The 27-year-old singer-songwriter behind Bright Eyes has been celebrated and shamed for his prolific writing slate and release schedule. It's been a roller coaster of quality and a steady rise of success, last documented with his double release of the acoustic "I'm Wide Awake, It's Morning" and electronic "Digital Ash in a Digital Urn" full-length CDs in January 2006.
He triumphantly returns today with "Cassadega," a brawny meditation on people and places - without naming too many names or getting too specific.
The poetic album is home to many Bright Eyesisms, both endearing and annoying.
Oberst has been drawing the Bob Dylan and Leonard Cohen comparisons for nearly a decade, with his music's Midwestern ethos and his lyrics' seeming older than his years. And while that was a valid criticism in 2000 when Bright Eyes' "Fevers and Mirrors" propelled the band out of rock clubs, Oberst since has found his own voice and style.

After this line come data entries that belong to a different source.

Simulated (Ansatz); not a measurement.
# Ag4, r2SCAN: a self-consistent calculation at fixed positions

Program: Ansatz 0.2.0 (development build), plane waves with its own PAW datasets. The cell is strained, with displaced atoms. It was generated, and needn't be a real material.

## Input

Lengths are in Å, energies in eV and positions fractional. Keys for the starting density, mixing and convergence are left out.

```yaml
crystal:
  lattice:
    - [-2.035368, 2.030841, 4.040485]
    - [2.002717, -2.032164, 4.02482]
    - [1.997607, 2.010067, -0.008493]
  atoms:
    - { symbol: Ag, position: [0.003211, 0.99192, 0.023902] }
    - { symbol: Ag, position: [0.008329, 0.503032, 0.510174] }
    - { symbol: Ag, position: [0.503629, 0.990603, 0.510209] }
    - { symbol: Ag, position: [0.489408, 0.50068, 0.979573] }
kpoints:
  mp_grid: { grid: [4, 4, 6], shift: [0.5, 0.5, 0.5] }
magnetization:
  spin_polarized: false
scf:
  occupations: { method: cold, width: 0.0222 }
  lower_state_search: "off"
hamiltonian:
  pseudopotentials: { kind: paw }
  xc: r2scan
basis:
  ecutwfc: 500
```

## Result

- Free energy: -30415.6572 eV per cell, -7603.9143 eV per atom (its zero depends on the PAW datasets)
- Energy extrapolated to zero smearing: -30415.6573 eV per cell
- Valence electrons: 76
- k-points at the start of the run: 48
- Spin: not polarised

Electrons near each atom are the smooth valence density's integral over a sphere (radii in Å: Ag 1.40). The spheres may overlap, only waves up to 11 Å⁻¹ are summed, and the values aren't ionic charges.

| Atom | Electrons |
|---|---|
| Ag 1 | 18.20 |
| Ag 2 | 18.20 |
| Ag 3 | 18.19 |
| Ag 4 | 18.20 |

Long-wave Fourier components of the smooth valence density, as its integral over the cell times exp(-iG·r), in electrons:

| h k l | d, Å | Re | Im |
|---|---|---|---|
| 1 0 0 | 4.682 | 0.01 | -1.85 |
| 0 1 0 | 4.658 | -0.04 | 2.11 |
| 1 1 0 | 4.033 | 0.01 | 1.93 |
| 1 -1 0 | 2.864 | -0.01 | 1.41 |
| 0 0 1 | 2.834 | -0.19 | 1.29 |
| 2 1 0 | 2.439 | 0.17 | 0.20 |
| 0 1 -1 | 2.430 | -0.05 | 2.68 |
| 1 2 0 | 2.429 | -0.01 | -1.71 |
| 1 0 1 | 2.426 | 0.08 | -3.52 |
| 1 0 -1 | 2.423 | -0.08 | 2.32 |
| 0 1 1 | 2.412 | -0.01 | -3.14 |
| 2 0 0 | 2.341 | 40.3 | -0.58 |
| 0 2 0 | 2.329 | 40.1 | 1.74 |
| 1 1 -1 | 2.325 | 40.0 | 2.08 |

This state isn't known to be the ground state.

His music draws from the country western of Hank Williams, the rock 'n' roll of Tom Petty and the literate folk of Willie Nelson. His words are his own, and while he's lost them in the past into pools of shakily self-aware vocals, Oberst and his producers keep them above the murk here. It's obvious he wants you to understand every word of "Cassadega," a nice allowance as the words here are more captivating than the music.
Spoken word, too
Oberst has fun with the jumpily verbose "Four Winds," singing hard, twangy vowels and experimenting with a stripped-down band. "Classic Cars" plays the other side, with soft vowels, crisp consonants and wordplay that hints at the severely natural - and also learned - talents of this young man from Omaha.
Oberst's addiction to including conversations, voice mails and faux-interviews in his music unfortunately continues here with the first track, rendering the first two minutes of the album useless. After you get past the woman's voice and the symphonic bombast, though, "Clairaudients (Kill or Be Killed)" is one of the album's gems.
Similar to the 90-second spoken intro to "I'm Wide Awake's" excellent opening track "At The Bottom of Everything" and the post-song rant after "Attempt to Tip the Scales" before that, the off-putting monologue is more a
nuisance than an addition. But once you're into the song, you get Oberst's wavering voice and unwavering guidance and inimitably artful prose.
"To the counterculture copyright/Get your revolution at a lower price/Or make believe and throw the fight/Play dead/It's exploding bags, aerosol cans/Southbound buses, Peter Pan/They left it up to us again/I thought you knew the drill/It's kill or be killed."
This record is his strongest lyrical offering to date, although fans in search of "I'm Wide Awake's" undeniable melodies won't find them as plentiful in this mostly down-tempo offering. "I Must Belong Somewhere" and "Hot Knives" are kind, upbeat respites heavy on the pedal steel, but they're far from required. Oberst weaves a quiet, '60s-tinged waltz like "Make a Plan To Love Me" into a bragging ballad such as "Soul Singer in a Session Band" like nobody else, and there's never a boring moment with Oberst.